Handling Large Content Repositories handling-large-content-repositories

Overview overview

Copying many blobs with the Content Transfer Tool (CTT) may take multiple days.
To speed up the extraction and ingestion phases of the content transfer activity to move content to AEM as a Cloud Service, CTT can use AzCopy as an optional pre-copy step. This pre-copy step can be used when the source AEM instance is configured to use an Amazon S3, Azure Blob Storage data store, or File Data Store. The pre-copy step is most effective for the first full extraction and ingestion. However, using pre-copy for subsequent top-ups is not recommended (if the top-up size is less than 200 GB) because it may add time to the entire process. Once this pre-step is configured, in the extraction phase, AzCopy copies blobs from Amazon S3, Azure Blob Storage, or File data store to the migration set blob store. In the ingestion phase, AzCopy copies blobs from the migration set blob store to the destination AEM as a Cloud Service blob store.

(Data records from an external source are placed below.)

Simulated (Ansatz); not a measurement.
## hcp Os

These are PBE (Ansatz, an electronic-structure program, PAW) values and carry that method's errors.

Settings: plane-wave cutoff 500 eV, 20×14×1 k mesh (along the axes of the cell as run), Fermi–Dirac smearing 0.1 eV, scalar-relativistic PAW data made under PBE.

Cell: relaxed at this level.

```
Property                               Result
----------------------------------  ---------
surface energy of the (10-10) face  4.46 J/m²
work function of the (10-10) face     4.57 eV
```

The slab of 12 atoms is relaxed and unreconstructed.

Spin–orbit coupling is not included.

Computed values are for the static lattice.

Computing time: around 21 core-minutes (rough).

Important Considerations before you Start important-considerations

Follow the section below to understand the important considerations before starting:

  • Starting from version 2.0.16 of CTT, the precopy setup is done automatically when the bundle is installed. Also, if the migration set size is greater than 200 GB, the extraction process automatically uses the precopy feature. The azcopy.config file is created in the crx-quickstart/cloud-migration/ directory. You do not need to manually do the precopy setup if you are using CTT version 2.0.16 or later.

  • Source AEM version must be 6.3 - 6.5.

  • Source AEM’s data store is configured to use Amazon S3 or Azure Blob Storage. For more details, see Configuring node stores and data stores in AEM 6.

  • Each migration set copies the entire data store, so only a single migration set should be used.

  • You need access to install AzCopy on the instance (or VM) running the source AEM instance.

  • Data Store Garbage Collection has been run within the previous seven days on the source. For more details, see Data store garbage collection.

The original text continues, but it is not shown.